Cheap Eat Challenge: Watch our family of 6 eat (or try to) on $6/day.
What? You think I'm being dramatic? You think brownies are good and all, but that they don't really change one's life? Well that shows how much you know. The first thing Kip ever gave me were brownies--wonderful, perfect, homemade brownies.
Of course, they weren't these brownies. If they'd been these brownies, I would have married him on the spot instead of dragging things out in bothering to think about the hugely life-changing event that marriage is. Some people get drunk in Vegas. Some people give brownies with browned butter frosting. So I suppose it's for the best that Kip and I discovered browned butter frosting after we were married and several children into it. Because some things are worth thinking through.
And now onto the recipe.
I wanted to steal this recipe. I really did. I wanted to post it and claim it all as my own. I wanted the glory. Because, truly, it is glorious. I tried to think of ways I could alter it so as to improve it or change it just a bit so I could say I had adapted it. But I didn't want to touch it. It is too perfect as is.
Here is the link. It's from a now defunct parenting magazine called Wondertime. And below you'll find the recipe written out. Because the link is very very hard to see.
A few notes:
This recipe is not your throw it together because you're in the mood kind of recipe. It's not hard, but there are three steps and between them you must cool the part before, so it's the kind of thing you start in the morning. I'm okay with that. It keeps me from making these so often that I gain 7 trillion pounds in 3 weeks.
Also, if you have excellent eyesight and read the link, you'll note that she recommends eating these cold for two reasons: one is that you'll be forced to savor them and the second is that they're better. I disagree on both points.
These brownies are awesome and if cold brownies are your thing, so be it, but I like them best at room temperature. The layers hang together better instead of getting so firm that they try (somewhat) to separate from the brownie, they are totally savorable (who says something has to be cold to slow you down) and I just really love the texture when they're soft with a supple frosting. (Boy, I think I need a cold shower just thinking about it. Maybe things do need to be cold to slow you down.)

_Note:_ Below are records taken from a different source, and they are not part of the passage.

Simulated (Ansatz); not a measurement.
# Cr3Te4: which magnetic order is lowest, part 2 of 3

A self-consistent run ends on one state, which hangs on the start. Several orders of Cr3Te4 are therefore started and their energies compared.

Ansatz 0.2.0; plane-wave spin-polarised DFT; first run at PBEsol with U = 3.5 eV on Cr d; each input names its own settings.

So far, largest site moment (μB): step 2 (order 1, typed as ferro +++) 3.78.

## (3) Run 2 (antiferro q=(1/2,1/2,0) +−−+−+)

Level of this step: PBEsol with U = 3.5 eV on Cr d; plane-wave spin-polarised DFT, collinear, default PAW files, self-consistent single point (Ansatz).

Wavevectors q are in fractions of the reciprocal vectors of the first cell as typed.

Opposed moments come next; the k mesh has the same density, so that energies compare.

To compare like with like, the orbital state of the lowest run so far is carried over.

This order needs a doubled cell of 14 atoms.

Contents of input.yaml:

Brownies with Browned Butter Frosting
Prep time: 20 minutes spread out over several hours
Cook time: 30 minutes
Cost: too much, but worth every penny: $4.76
(this is for brownies and toppings: butter: 1.25, unsweetened chocolate: 2.00, eggs: .40, flour: .09, sugar: .32, powdered sugar: .45, vanilla: .05, cream: .20)
1/2 C butter
6 ounces unsweetened chocolate
2 C sugar
4 large eggs
1/2 tsp salt
1 C flour
1 tsp vanilla
Heat oven to 300. Butter a 9x13 pan and line it with buttered parchment paper to fit the bottom of the pan. (I didn't; I only lightly greased mine and all was quite well.)
Melt the butter and chocolate on low heat. (Did mine in the microwave.) Remove and cool. Beat eggs with sugar and salt for 8 minutes. (I did mine for 8 minutes, but felt that at 5 or 6 they were as fluffy and thick as they ever got, so you can probably cut this time down a bit.)
Fold in the chocolate, then flour and vanilla.
Pour into the pan and bake for about 30 minutes. (Mine went 32-33 minutes.) Cool about and hour and a half.
1/2 C butter
2 C powdered sugar
1/4 C heavy cream
2 tsp vanilla
Melt the butter on low heat until it browns. The original recipe said to do it for 25 minutes on low. I did this and had to turn it up at the end to get it to brown. You can probably do it faster on medium heat, but it will need your attention so you don't burn your butter. For those who haven't browned butter: The butter will melt; it will reduce; it may foam; it will begin to change color. You will want it to be a nice caramel color. There may well be some solids (dark fleck like things) at the bottom of the pan; this is fine. It will begin to smell nutty. You'll want to swirl your pan or stir it so parts don't burn. When it's caramel colored with a nutty smell, take it off. Give it a minute to cool and pour it into a bowl. If you leave it in the pan, it will continue to cook and may burn.
Remove from heat and beat in the sugar, cream and vanilla.
Frost the brownie layer while it's still a tad warm.
Let cool at least 15 minutes. (I left mine much longer and all was well.)
Note: I know it takes a teeny bit of faith to use the unsweetened chocolate on the top. DO IT. It's the perfect contrast to the sweet brownie. It will not seem you are eating unsweetened chocolate at all. It will merely seem very chocolate-y and very browned butter-y.
3 Tbsp butter
4 ounces unsweetened chocolate
Melt the butter and chocolate in a small pan on very low heat. (I did mine in brief--20-30 second--intervals as I always do when melting chocolate.) Pour over the icing layer and gently spread it by tipping the pan back and forth.
Let the whole thing cool for about an hour then cut the brownies into squares.
Refrigerate it if that's your thing.